Controversies, turmoil, humility and humour. Steinar Ellingsen looks back at the year in journalism.

*The article has been updated to correct a factual error. We had mistakenly named Hedley Thomas as the journalist from The Australian who wrote that Julia Gillard had set up a “trust fund” rather than a “slush fund” in the paper’s reporting on the AWU saga. This is incorrect. While Hedley Thomas was the journalist who wrote most of the publication’s reports on the issue, the mistake referred to below was made by another reporter. upstart apologises to Hedley Thomas for the mistake. 

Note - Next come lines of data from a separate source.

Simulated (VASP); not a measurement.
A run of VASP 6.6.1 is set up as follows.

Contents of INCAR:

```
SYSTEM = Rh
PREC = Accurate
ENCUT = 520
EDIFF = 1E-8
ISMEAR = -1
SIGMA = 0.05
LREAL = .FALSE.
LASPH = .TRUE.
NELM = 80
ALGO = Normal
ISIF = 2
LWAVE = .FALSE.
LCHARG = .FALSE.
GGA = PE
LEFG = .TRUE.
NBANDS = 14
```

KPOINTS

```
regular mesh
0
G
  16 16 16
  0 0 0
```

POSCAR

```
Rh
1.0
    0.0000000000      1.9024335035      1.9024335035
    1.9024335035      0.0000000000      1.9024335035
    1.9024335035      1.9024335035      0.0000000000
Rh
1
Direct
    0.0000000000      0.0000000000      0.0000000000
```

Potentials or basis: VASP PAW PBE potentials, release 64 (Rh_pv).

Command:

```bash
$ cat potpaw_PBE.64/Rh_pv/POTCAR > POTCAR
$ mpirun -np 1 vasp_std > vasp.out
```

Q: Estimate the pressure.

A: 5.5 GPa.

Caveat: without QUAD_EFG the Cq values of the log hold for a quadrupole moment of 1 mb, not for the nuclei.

10. David Speers asking Bill Shorten about Peter Slipper

When Sky News journalist David Speers interviewed Bill Shorten in April, it appeared the Workplace Relations Minister had received a gagging order from the party and/or the PM. Mr. Shorten did a remarkably poor job of weaselling his way out of Speers’s very straightforward question: ‘do you think Mr. Slipper should return to the chair while these civil claims (of sexual harassment against James Ashby) are being played out?’ As mUmbrella’s Tim Burrowes so neatly put it (borrowing a line from the BBC comedy series The Thick of It), it was ‘like watching a lion rape a sheep. But in a bad way.’

 

9. Jonathan Holmes saying he’s sorry (or did he really?)

The biter bit. The critic castigated. The pontificator pwned.’ 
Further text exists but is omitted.